Schools Are Teaching Less Fiction Because Fiction Isn't Helpful for Shitty Business Jobs

Comments

1
What can I tell ya'? We're a nation of philistines, and that's in spite of the fact that all of us were forced to read Ray Bradbury and George Orwell in high school. The learners will continue to learn on their own, and most of humanity will grow up to be something disappointing.

The asshole quoted is wrong about something in particular, though; creative people tend to do very well at winning arguments, and better at putting evidence to work for them in making their points. What that has to do with fiction, I'm not exactly sure.
2
In Neal Stephenson's novel Anathem--I know, it's fiction--there is a passage that talks about how people's days used to be FILLED with stories (think "avoiding death by tiger and/or starvation"), but it's bad for modern employers when their workers have stories. If you have a story about your day, it's because something unexpected or unwanted happened on the job. They want you to have a boring, predictable day, so you are productive. So instead of having stories of our own, we immerse ourselves in others', like reality TV or professional sports.

This article/issue is about shutting off one more source of stories that will make us unproductive.
3
If you found *this* alarming, how did you feel about the courts saying that schools could strip search children over Advil?

Or that time where schools were giving kids laptop computers with webcams and spying on them in their own home? Even busting a kid for drugs in his bedroom when he was eating mike-and-ikes?

But yeah, god forbid the schools stop having kids read shitty books.

Just what the hell do you think the purpose of modern schools is? (tip: It ain't about education any more.)
4
"Look at my incoherent argument that makes no sense at all that I use to try to prove that schools suck."

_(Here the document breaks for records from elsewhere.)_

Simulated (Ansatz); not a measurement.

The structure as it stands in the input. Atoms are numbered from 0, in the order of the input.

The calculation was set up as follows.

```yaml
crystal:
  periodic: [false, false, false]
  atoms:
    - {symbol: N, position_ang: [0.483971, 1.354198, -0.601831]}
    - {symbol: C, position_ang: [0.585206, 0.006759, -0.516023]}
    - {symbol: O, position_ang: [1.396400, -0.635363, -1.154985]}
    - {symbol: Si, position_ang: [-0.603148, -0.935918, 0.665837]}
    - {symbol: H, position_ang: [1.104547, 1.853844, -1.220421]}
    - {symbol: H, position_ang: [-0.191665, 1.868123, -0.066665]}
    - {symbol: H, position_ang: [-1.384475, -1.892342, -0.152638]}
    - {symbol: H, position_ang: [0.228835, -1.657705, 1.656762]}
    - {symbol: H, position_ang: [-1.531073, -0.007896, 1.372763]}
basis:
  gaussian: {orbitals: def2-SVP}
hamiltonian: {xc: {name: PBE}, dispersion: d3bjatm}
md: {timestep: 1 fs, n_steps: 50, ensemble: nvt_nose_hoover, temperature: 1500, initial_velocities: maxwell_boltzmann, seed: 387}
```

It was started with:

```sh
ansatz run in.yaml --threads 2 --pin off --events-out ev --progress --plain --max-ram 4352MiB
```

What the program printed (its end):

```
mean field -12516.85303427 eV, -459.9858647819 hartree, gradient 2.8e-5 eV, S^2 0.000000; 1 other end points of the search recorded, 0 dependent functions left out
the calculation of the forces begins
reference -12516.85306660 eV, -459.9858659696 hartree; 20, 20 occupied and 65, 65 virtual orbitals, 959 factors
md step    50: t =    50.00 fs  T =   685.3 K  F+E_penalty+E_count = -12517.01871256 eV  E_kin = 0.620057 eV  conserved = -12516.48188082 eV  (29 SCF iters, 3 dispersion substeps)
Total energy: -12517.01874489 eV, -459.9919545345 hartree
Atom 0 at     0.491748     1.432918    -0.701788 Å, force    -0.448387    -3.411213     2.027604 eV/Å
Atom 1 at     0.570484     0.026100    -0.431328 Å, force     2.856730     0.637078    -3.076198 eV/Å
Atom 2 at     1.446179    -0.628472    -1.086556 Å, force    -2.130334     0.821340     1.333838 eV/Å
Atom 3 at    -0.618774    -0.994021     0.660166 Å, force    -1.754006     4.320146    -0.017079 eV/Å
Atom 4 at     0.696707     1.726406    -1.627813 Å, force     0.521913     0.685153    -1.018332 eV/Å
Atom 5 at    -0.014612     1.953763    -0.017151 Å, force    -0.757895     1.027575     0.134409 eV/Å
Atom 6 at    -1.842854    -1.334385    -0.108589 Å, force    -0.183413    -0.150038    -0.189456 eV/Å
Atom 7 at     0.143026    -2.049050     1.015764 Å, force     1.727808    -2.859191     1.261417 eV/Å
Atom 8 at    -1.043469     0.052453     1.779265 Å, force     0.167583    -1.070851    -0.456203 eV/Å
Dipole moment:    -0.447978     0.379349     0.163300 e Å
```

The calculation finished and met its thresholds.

Yeah, go ahead and hold your shitty self up as an example of how schools suck. You do that. Your argument negates itself, and you look like a blithering idiot.
5
As someone who works closely with the mathematics Common Core State Standards, I can tell you that interpreting them is not always the easiest task. I agree that fiction should have a prominent place in education. If you read the standards, the intention is for the burden of teaching nonfiction to fall on all teachers so that English teachers don't have to cut out as much (from the WP article):

"Social studies teachers, for example, could have students read the Rev. Martin Luther King Jr.’s “Letter From a Birmingham Jail,” while math students could read Euclid’s “Elements” from 300 B.C."

English teachers should not cut back on fiction - but other subjects should pick up some slack on reading and writing subject-relevant nonfiction. I personally enjoy reading nonfiction - and the analysis of it all. I would have enjoyed more of that in school and less multiple choice memorization tests.
6
Hey guspasho, let me just reword my point: public schools don't give two shits about educating young people. Schools are just trying to push out productive workers, not educated citizens. This rather trivial article about the degrading quality of education shouldn't be surprising to anyone, unless you're a Constant moron. If you think public schools are there to educate young people, then you haven't been paying attention to what schools are actually doing. As an example:What percentage of high school freshmen graduate after 4 years in this city? Is it still half? And if that's the case, does it fucking matter what fucking books they read? No! It doesn't, this concern is completely bullshit.

Put this ordeal in perspective.
7
This probably wouldn't be an issue if fiction writing over the past 20 or so years wasn't largely forgettable. Even the Pulitzer folks have given up on the genre these days. Once fiction comes back, readers will likely come back too, including schools and students.